Journal of World Popular Music, Vol 3, No 1 (2016)

doi:10.1558/jwpm.v3i1.27639

doi:10.1558/jwpm.v3i1.27639

Book Review

Jason Toynbee, Catherine Tackley and Mark Doffman, eds. 2014. Black British Jazz: Routes, Ownership and Performance. Farnham: Ashgate. 244pp. ISBN 978-1-4724-1756-5 (hbk)

Reviewed by: Lawrence Davies, King’s College London, UK

lawrence.davies@kcl.ac.uk

Keywords: British jazz; race; colonialism; transnationalism; reggae; blues

Black British Jazz is the first edited collection of its kind. It addresses a historic lack of representation for black British musicians in academic and popular literature on jazz, making it a useful—if not essential—antidote to Jim Godbolt’s (1984, 1989) lamentably pale-faced histories of jazz in Britain. The book builds on the AHRC-funded research project “What is Black British Jazz? Routes, Ownership and Performance”. However, this relationship is not referred to explicitly in the text until the final chapter by Byron Dueck. This is somewhat surprising, as Dueck’s explanation of both the project itself, as well as public grumblings surrounding the legitimacy of research into explicitly “black British” jazz, would probably have been worth stating up front. As Dueck observes, a number of high-profile (white) jazz musicians and promoters criticized the decision to spend public money on an ostensibly “niche” topic, and that its focus was “divisive” (200–201). Yet Black British Jazz shows how race continually bubbles under the surface of British jazz history. Black Britons are consistently underrepresented in higher education and formal musical training settings compared to their white counterparts (214–15), and have long had to navigate the expectations and fantasies of white audiences. At the same time, the visibility and success of a small number of black musicians between the 1980s and 1990s has led to suspicions from the wider British jazz community that ethnicity can trump talent and training (212). Consequently, many black musicians are somewhat ambivalent about their musical identity: while the label “black British jazz” can allow musicians to lay claim to a distinctive musical heritage, it can also gloss over aesthetic diversity, and foster unwelcome division within the jazz community as a whole (204).
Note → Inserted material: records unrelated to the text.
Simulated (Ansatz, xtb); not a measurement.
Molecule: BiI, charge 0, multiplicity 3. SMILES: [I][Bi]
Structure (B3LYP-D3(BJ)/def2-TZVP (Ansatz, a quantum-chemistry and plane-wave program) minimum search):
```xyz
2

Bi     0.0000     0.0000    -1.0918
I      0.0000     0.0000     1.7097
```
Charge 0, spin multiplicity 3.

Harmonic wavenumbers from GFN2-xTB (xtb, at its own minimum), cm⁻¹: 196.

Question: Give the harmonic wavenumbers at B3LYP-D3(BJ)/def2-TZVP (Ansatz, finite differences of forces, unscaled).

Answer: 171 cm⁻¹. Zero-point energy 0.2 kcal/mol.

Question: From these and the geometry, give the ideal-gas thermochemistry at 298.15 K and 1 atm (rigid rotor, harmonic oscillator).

The book’s scope is broad, ranging from mid-nineteenth-century African American minstrel troupes to present-day composer-performers such as Shabaka Hutchings and Peter Edwards. In chapter 2, Howard Rye trawls newspaper, theatre and sound archives to uncover an established tradition of black music and entertainment in Britain stretching back to 1860. Rye’s meticulous account, never missing an opportunity to provide precise dates, locations and personnel, shows how African American performance was consistently popular throughout the latter half of the nineteenth century. While this often came in the derogatory and stereotypical form of minstrelsy, it also allowed African and Caribbean diaspora musicians in Britain to meet the general demand for black bodies on stage. Quickly dispensing with the myth that black British musical culture is merely a “post-Windrush” phenomenon (24), Rye’s copious source work provides much anti-essentialist ammunition. A successful black musician was one who could navigate the expectations of his or her audience (23–25). While white audiences repeatedly confused the stereotyped blackness of their main “point of contact”—minstrelsy—with historical reality (27), black performers became ever more adept in mastering and combining the latest exotic fashions. The heterogeneity of black music is therefore not “natural” or “innate”, but rather conscious and cultivated (37).

Interestingly, Toynbee, Tackley and Doffman do not draw heavily on Paul Gilroy’s (1993) renowned “Black Atlantic” interculture as a guiding theoretical framework. Instead, the forging of simultaneous and often conflicting identities—black, Jamaican, British, jazz musician—result from a different kind of “double consciousness”. The authors draw on Guthrie P. Ramsey’s (2003) autoethnographic study Race Music to highlight tensions between “roots”: home, tradition and community; and “routes”: migration, cosmopolitanism and hybridity (2–3). In chapter 3, Tackley draws on historic interviews with musicians Joe, Laurie, Clare and Frank Deniz to show that, while black musicians had to navigate broader expectations and outright prejudice surrounding their ethnicity and role as musicians, jazz also functioned as a musical community in which new identities could be forged. These performers’ involvement within the musical life of Cardiff’s Tiger Bay and London’s West End between c.1920 and 1945 “provided opportunities for [the] (re)construction of ‘new and wider’ roots and identities [that] often resonated in [musicians’] performances” (60).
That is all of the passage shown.